Another post on the Freeport Blvd Transportation Plan. See the category Freeport Blvd for others.

The plan states, page Appendix A-9, “Fruitridge Road: The left turn from Freeport Boulevard to Fruitridge Road includes two left turn lanes, which may not be needed given the turn volumes. U-turns are moderately used at this location.” Despite this statement, the plan for this intersection is to leave it essentially unchanged. The diagram from Appendix F Design Layout is below.

Freeport - Fruitridge intersection design
Freeport Blvd Transportation Plan, Freeport-Fruitridge intersection design

The same seven lanes across for the north side of the intersection (to the right in the diagram), 86 feet for a person using the crosswalk, with no pedestrian refuge in the middle. Long crosswalks like this require a long pedestrian signal to meet federal standards, which of course slows all other movements in the intersection. In an effort to ease motor vehicle traffic by maintaining unneeded lanes, the city is actually slowing down everyone at the intersection, and making traffic worse rather than better.

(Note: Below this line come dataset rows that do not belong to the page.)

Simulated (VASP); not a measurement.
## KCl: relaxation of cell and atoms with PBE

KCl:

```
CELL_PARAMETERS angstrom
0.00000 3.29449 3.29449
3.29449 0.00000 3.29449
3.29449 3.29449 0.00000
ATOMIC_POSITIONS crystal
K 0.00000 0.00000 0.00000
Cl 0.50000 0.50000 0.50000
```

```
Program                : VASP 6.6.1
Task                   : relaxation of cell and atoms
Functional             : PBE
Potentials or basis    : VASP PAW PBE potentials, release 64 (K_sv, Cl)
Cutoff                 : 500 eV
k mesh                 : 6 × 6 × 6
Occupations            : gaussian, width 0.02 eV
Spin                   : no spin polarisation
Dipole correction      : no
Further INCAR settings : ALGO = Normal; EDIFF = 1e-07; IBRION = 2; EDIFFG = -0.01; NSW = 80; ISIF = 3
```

The same dedicated double left turn lanes southbound (from the left). The same dedicated right turn lanes which require right turning traffic to conflict with the bike lane as they merge (out of the diagram left and right). The same free-right, high-speed slip lane from Fruitridge westbound to Freeport northbound which presents a tremendous hazard to walkers, bicyclists, and drivers traveling on Freeport.

Again, the city has released a final draft plan which fails to meet the needs of the community, fails to calm traffic, and fails to keep people (walking, bicycling, and driving) safe.